Benjamin Friedlander describes the generally hostile reaction of the Buffalo Poetics Listserv when he began posting his “Anti-Hegemony Project,” which consists of contributions to the Listserv that discuss the vaunted Language poet Ron Silliman. Friedlander's posts contrasted with the usual Listserv traffic at the time, but not in subject matter or critical appraisal of Silliman; like much normal Listserv discourse, the “Anti-Hegemony Project” expresses both positive and negative reactions to Silliman the poet and personality. The primary uniqueness of Friedlander's posts is their style: the syntax and language of the Silliman posts are lifted directly from chat rooms devoted to fans of the pop singer Madonna (“I am normally a Silliman fan to the max, but I think I am slipping. What is the story on him and Lyn Hejinian being terrorists?”12). Friedlander, in his introduction to “Anti-Hegemony Project,” posits this question: “ Could it be that the [Silliman] postings [. . .] wounded the vanity of the List as a whole, and not merely the figures named directly?”13 Friedlander proposes that because his posts appear to treat an intellectually prized poet and poetic movement as, in his words, “adolescent twaddle,” the posts were seen as a threat. Like Flarf, Friedlander's project addresses and attempts to counter a certain insularity and preciousness in the poetic community. “We have in the [Anti-Hegemony Project] the bold, vigorous, and semi-lucid prose, the biting sarcasm, the pungent opinionation, and the unscrupulous directness of the world beyond poetry.”14 Implied in both Friedlander and Mohammad's projects is the necessity to bridge the distance between the world of poetry and the world beyond poetry as both are commonly conceived. In Mohammad's view, “ [Mainstream poetry] would have to be aggressively public, perhaps--distributed via mass mailing or spam messages, say. It would have to be as shameless as television . . .”15
In this formulation, the epiphanies, values and insights presented in this new mainstream poetry would figure to be radically different than the world presented by the discourse on the Buffalo Listserv and/or the world presented in a poem like Mary Oliver's “The Dipper,” which ends:
And still I hear him—
and whenever I open the ponderous book of riddles
he sits with his black feet hooked to the page,
his eyes cheerful, still burning with water-love—and thus the world is full of leaves and feathers,
and comfort, and instruction. I do not even remember
your name, great river,
but since that hour I have livedsimply,
in the joy of the body as full and clear
as falling water; the pleasures of the mind
like a dark bird dipping in and out, tasting and singing.

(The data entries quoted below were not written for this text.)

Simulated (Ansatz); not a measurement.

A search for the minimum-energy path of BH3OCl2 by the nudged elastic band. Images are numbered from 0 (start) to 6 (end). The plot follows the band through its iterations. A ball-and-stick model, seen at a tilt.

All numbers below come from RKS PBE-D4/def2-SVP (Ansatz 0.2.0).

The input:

The simple world as presented here is perhaps enticing, a pastoral world “full of leaves and feathers,/and comfort, and instruction.” But it would indeed seem odd to argue for this as language or a world that can be labeled mainstream or ordinary—there's not only an assumption of an unusual degree of safety and comfort in these lines, but also an assumption of ample time for both leisurely experiencing nature and contemplating its importance.16 There's lyricism and emotion here but it is the lyricism and emotion of a relatively rare level of comfort, of an arguably naïve purity.
___________________________
12 Benjamin Friedlander. Simulcast. 105
13 Ibid. 43-44
14 Ibid. 44
15 “Towards a Mainstream Poetics.” http://epc.buffalo.edu/authors/bernstein/syllabi/readings/flarf.html
16 This observation about Oliver's poem is stated with the knowledge that it takes a certain degree of leisure and privilege to have the time to run Google searches and create Flarf poems.